The Gülen Movement is under serious scrutiny by the media in Azerbaijan for attempting to infiltrate Azeri state institutions following a dispute when the government shut down schools operated by the movement in the country and was faced with a defamation campaign.
According to the Azeri daily Yeniçağ, the Gülen Movement has started a defamation campaign against the government of Azerbaijan and businessmen who refused to side with them following a dispute and put tremendous psychological, financial and social pressure on individuals through agents who were appointed to critical positions in state institutions, resembling their tactics in Turkey.
It is alleged that the movement has been operating in Azerbaijan for over 20 years and has used schools and educational institutions as a means to gain prominence and strength in the country. They encouraged their graduates to seek influential government positions while they were able to take hold of an oil company, which provided significant resources and funding for their operations. For instance, many Gülenist agents allegedly work for the office of the president, the customs committee, the cabinet and more. While the movement had close to no funding in the 1990s when they first started operating in Azerbaijan following the fall of the Soviet Union, but today they have amassed a significant fortune that enables them to challenge the Azeri government and businessmen who question their controversial power in the country, according to Yeniçağ.
Charter schools operated by the movement have served as a tool to instill Gülenist ideologies in students and pay allegiance to the movement, while encouraging students – possible future loyalists – to avoid paying allegiance to the state. For instance, private tutoring was available after school where students were subjected to anti-Azeri government propaganda.
The movement's media outlets in Azerbaijan have also conducted propaganda to discredit the government and blamed Recep Tayyip Erdoğan for school closures. These allegations have received a wide range criticism in the country as they claimed such allegations attempt to discredit and humiliate the government to send the message that it is a weak country unable to make its own decisions and is greatly influenced by other countries. Likewise, their agents have sent messages on social media and pretended that they stood strong while they tried to reassign teachers, whose job contracts expired when schools were closed, to affiliated companies.

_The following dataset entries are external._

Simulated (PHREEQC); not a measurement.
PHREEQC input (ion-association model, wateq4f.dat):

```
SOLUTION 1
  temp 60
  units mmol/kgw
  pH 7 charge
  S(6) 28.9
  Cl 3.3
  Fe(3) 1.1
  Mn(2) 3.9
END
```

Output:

On a different note, it was stated that the Aral Group, the largest construction firm in Azerbaijan has faced a defamation campaign following statements by its founder Ahmet Çetin when he expressed his support for President Erdoğan. Previously, the movement has had favorable relations with the group but has constantly attacked it in the Azeri Zaman newspaper and Hazar TV channel.
Numerous schools and prep schools were expropriated in Azerbaijan following allegations that the Gülen Movement is attempting to infiltrate state institutions. In this regard, a number of educational institutions including Çağ-Kafkas University in Baku were transferred to State Oil Company of Azerbaijan Republic (SOCAR).
Besides Azerbaijan, the movement has also been scrutinized by the governments of Russia, Germany and Uzbekistan. The Russian Federal Security Service (FSB) had previously conducted an operation and deported many Gülenists from Russia between 2002 and 2004 with the claim that the movement collects intelligence for foreign states. All activities of the movement were subsequently banned by Russia's Supreme Court in 2008. Similar investigations were carried out in Germany where reports claimed schools and organizations affiliated with the Gülen Movement were anti-democratic and posed a threat to the German constitution.
The Gülen Movement is a multinational movement led by the U.S.-based imam, Fethullah Gülen, who lives in self-imposed exile in rural Pennsylvania and is accused of wiretapping thousands of people including Turkish government officials and encrypting phones. It has over 140 private schools around the world including the U.S., Europe, Asia, and Africa. It has been accused of infiltrating state institutions to gain control of state mechanisms and illegal wiretapping, forgery of official documents and spying in.